Judicial Candidate Charged With Felony Perjury Alleges Assistant Attorney General Misled Grand Jury

sandy russell
Sandy Finch Russell

A one-time judicial candidate awaiting trial for perjury connected to a document she filed with the Cochise County Elections Department in April 2020 has asked a judge to force the Arizona Attorney General’s Office to obtain a new criminal indictment, if it can.

Sandra Finch Russell ran in November 2020 as an Independent for a seat on the Cochise County Superior Court. She was indicted by a state grand jury in October 2021 for one count of felony perjury in connection to a Declaration of Qualification Russell signed indicating she would be a “citizen of Arizona for 7 years before my election.”

The Arizona Constitution only requires a superior court judicial candidate have five years of “residency” in Arizona as of the date the term begins. But there was an interesting twist to Russell’s candidacy – her admission under oath during a September 2020 election challenge hearing that she voted in Georgia in May 2016.

Despite the out-of-state voting issue, Cochise County’s presiding judge at the time ruled Russell was eligible to be on the ballot as the preponderance of evidence showed she was a resident of Arizona prior to Jan. 4, 2016. That, said the judge, satisfied the constitutional qualification.

Despite that ruling, Assistant Attorney General Todd Lawson went before a state grand jury in Maricopa County more than one year later to seek an indictment against Russell for perjury. The criminal charge alleges Russell violated state law when she “knowingly signed” the Declaration of Qualification with its seven-year reference in April 2020.

Judge Michael Peterson from Graham County is assigned to Russell’s case to avoid any conflicts from having a Cochise County judge hear the matter. Earlier this month, Russell’s defense attorney asked Peterson for a court order remanding the case back to the state grand jury for another presentation to see if Lawson can obtain a indictment.

If no indictment is issued then the felony perjury charge against Russell must be dismissed.

Russell’s attorney, Louis Fidel, contends the initial grand jury presentment by Lawson was “replete with legal and factual errors and other improprieties.” As a result, Russell was “denied her substantial due process right to a fair and unbiased presentation of evidence before a grand jury that had been accurately informed of the facts and accurately instructed on all of the applicable law,” according to Fidel.

The errors alleged by Fidel include grand jurors not being instructed on the factors in state law for determining residency, not being provided the legal definition of citizenship, and not being presented “abundant exculpatory information known to the state” as a result of the election challenge hearing.

“Ms. Russell’s statements in the nomination paper were based on the fact that Ms. Russell married her husband, a longtime resident of Sierra Vista, Arizona, in September 2013, moved to Arizona with her young daughter from a previous marriage, and has resided and intended to reside in Arizona since that time,” according to Fidel.

The motion challenging the grand jury proceeding was filed Jan. 3, the same day Fidel filed a 511-page supplement in support of a motion filed last month seeking to hold any potential jury trial in another county due to extensive media and social media coverage in Cochise County.

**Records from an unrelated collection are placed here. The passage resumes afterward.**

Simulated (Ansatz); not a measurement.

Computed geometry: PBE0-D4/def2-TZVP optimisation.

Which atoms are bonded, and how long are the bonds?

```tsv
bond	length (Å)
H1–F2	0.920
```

Fidel’s change of venue motion notes Arizona’s Rules of Criminal Procedure entitle a party to change the place of trial to another county if the party demonstrate a fair and impartial trial is not possible in the original county for any reason other than the trial judge’s interest or prejudice.

“The state’s claim is, in essence, that Ms. Russell committed fraud upon the office of Cochise County Superior Court judge and the voters of Cochise County with respect to her qualifications for office,” Fidel argued. “Under these circumstances, Ms. Russell maintains that she cannot receive a fair trial in Cochise County as the court, itself, and the jurors in her case (which will be drawn from a pool of qualified resident electors of Cochise County) are the alleged victims in the case.”

A Jan. 27 hearing is slated on Russell’s two motions. Peterson has already scheduled the four-day trial to begin April 5, although where the trial will be held -if it is held- won’t be decided until the hearing.

One mystery solved by Fidel’s motion for remand is that one of Russell’s judicial competitors, Anne Carl, filed the complaint which eventually led to the criminal indictment.